The continuous futures contract of crude oil on the Multi Commodity Exchange (MCX), which established its latest uptrend in November 2020, rallied sharply from ₹2,570 to reach ₹4,920 levels in March this year. The contract then faced a correction, started to appreciate again after taking support at ₹4,220 in the final week of March.

However, in May, when the contract reached ₹4,920 it struggled to move past it, once again, and largely moved sideways. The price did not fall like in March, though.

The contract seemed to attain enough momentum because of which it breached ₹4,920 last week. Besides, it rallied past the psychological level of ₹5,000 a week ago. This affirms the renewed bullish momentum increasing the likelihood of further rise in price.

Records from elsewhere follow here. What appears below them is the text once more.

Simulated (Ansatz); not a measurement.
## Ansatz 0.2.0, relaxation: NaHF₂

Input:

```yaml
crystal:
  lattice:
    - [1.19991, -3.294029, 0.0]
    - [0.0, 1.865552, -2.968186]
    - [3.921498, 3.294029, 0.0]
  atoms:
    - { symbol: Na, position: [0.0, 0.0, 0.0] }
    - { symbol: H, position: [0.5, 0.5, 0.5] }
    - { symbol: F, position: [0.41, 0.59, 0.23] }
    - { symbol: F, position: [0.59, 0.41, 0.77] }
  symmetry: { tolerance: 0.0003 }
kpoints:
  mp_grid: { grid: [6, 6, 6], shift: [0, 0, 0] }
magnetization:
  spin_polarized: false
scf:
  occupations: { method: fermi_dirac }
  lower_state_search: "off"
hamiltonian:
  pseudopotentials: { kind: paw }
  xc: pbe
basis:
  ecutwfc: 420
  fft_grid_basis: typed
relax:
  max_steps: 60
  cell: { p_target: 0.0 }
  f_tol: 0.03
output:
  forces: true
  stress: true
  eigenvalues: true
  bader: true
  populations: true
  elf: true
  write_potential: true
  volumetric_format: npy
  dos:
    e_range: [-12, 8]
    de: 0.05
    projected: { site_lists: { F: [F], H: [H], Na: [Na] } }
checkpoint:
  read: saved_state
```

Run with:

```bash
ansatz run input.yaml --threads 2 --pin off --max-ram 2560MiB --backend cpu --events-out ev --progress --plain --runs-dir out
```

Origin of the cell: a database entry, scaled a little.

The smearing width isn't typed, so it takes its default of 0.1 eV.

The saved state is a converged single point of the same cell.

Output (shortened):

Supporting this, the relative strength index (RSI) and the moving average convergence divergence (MACD) indicators on the daily chart are showing fresh uptick and both remain in their respective bullish territory. The average directional index (ADX) shows considerable bull strength. Also, the near-term uptrend can stay intact until the futures stay above ₹4,900.

On the back of the above factors, one can be positive and consider initiating fresh buys. That is, buy June expiry crude futures on the MCX with stop-loss at ₹4,900. The contract is expected to reach ₹5,300 in the near-term and if this level is breached, it can even touch ₹5,500. Once the price crosses ₹5,300-mark, shift the stop-loss upwards to ₹5,050.